Friday, January 26, 2018

Gordon Friesen's `The Strange Death of Phil Ochs' `Broadside' Magazine Article of 1976 Revisited



         
(In the October-December 1976 issue of the now-defunct Broadside: the topical song magazine,” a founder and longtime editor of that non-profit folk music publication who died in 1996, Gordon Friesen, provided U.S. music fans with the following interesting alternative take on the 1960s topical and anti-war protest folk singer-songwriter Phil Ochs’s strange death to that presented in the 2011 documentary film about Phil Ochs, There But For Fortune, which was later broadcast in January 2012 on the PBS series, American Masters)

"It is indicative of the depth of the brainwashing to which the American people have been systematically subjected that too many of them accept Phil Ochs’ death as a not too uncommon breakdown of a personality. But the accumulated facts raise more than a suspicion that a plot existed leading to his deliberate destruction. Let us look at some of these facts which would impel the reactionary, fascist-type U.S. imperialists to reach the decision that Phil Ochs must die.

"The brainwashing of the people by the U.S. ruling class has created a tendency by artists, especially dissident songwriters, to underestimate the ferocious measures the ruling class will employ to destroy them. We know that the Wobbly balladeer Joe Hill was framed and executed by a firing squad (Phil knew this and even wrote a song expressing his admiration of Joe Hill). The woman radical songwriters, Fannie Sellins and Ella May Wiggins, were shot to death by police. Aunt Molly Jackson and her fellow songwriting relatives, Jim Garland and Sara Ogden, were forced to flee for their lives from the Harlan County, Kentucky, coal fields.

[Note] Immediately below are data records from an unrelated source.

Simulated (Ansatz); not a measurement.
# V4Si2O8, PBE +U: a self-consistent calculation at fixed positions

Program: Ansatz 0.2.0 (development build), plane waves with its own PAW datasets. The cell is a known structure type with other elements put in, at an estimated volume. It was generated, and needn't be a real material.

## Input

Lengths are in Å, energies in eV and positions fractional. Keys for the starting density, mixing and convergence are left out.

"A fascist vigilante mob, aided by N.Y. State and local police, tried to murder Paul Robeson at Peekskill. He was finally silenced and driven into exile by the U.S. government. Even Woody Guthrie stated in print he was under surveillance by what he called the F-B-Eyes. Many Pete Seeger concerts were picketed by John Birchers handing out inflammatory leaflets urging at least by implication, violence against him. In 1940 the Oklahoma Red Dust Players were raided and scattered to the winds.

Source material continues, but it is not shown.